Last week's death of two skydivers at Freefall Adventures Skydiving School in Cross Keys, New Jersey has the airport's neighbors crying foul faster than the terminal velocity of freefall. These are just the latest in a string of deaths over the past few years at the skydiving school, where packing your parachute should come only after signing your Last Will and Testament.

Truth be told, the deaths at Freefall Adventures don't appear to be statistically out of line from what you would expect at any other skydiving school. That's small consolation to the human projectiles themselves when they realize that they're about to play smashmouth with the earth at 120 miles per hour, and the earth's gonna win.

Now, consider that the area surrounding the skydiving school was mostly rural when it first began operating decades ago. Since then, suburban sprawl has replaced the lush green landing pads which surrounded the school, which makes it much more likely that an errant skydiver could be crashing into a nearby home.

Already they've come close. Last week's death ended with the skydivers' broken bodies laying in an 8-inch deep impact hole of the front yard of an abandoned home. A few years back, a skydiver fell to his death and landed in the driveway of a home as the home's family watched in horror from their front porch just feet away. Ironically, this jumper hit the driveway's basketball hoop on the way down. It didn't break his fall, but hey, two points.

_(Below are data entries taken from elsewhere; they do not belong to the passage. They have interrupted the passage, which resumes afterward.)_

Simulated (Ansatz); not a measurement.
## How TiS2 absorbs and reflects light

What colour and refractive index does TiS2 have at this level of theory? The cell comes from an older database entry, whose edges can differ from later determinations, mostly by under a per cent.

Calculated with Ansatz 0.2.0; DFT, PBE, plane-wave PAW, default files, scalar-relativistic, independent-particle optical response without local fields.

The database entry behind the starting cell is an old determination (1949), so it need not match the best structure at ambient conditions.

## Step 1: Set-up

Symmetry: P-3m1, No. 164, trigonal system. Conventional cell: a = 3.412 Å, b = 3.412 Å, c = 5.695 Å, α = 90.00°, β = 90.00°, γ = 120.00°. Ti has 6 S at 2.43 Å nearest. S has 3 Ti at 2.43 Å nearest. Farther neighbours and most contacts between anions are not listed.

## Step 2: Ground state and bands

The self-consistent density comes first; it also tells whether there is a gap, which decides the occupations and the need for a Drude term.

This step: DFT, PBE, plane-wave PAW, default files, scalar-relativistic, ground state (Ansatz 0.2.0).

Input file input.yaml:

So it seems like the local residents may have a point. Right?

Wrong. Sure, noone wants a human missile to throttle itself through their roof and land in their living room. Or worse, imagine a falling skydiver landing on a child. But, frankly speaking, the chances are much more likely that you'll be killed driving to your lawyer's office on the way to sue the skydiving school.

Especially if you drive the way I do.

In a world where everybody seems to have their own cause celeb, it doesn't surprise me that there are those who now want to ban skydiving in suburban areas. It also doesn't surprise me that families would be concerned about the potential for a hazardous situation. But what does surprise me is that anybody takes this seriously.

At least in this area, no skydiver has hit or hurt a person. Or even damaged property (basketball hoop excluded). I'm pretty confident that the world-wide statistics are similar. So, from a cost-benefit perspective, what really is the cost to local residents if skydiving continues? I've heard of the "emotional trauma" that witnesses to skydiving deaths experience. Well, I've got an idea to give them, which is the same thing I would say to someone who is against pornography - if you don't want to see it, then don't watch. That's how things work in America, the land of the free, and the home of the brave.

I can assure you that the sky is in fact not falling, even if the public's support for skydiving is.

And that's from someone who lives just a mile from Freefall Adventures.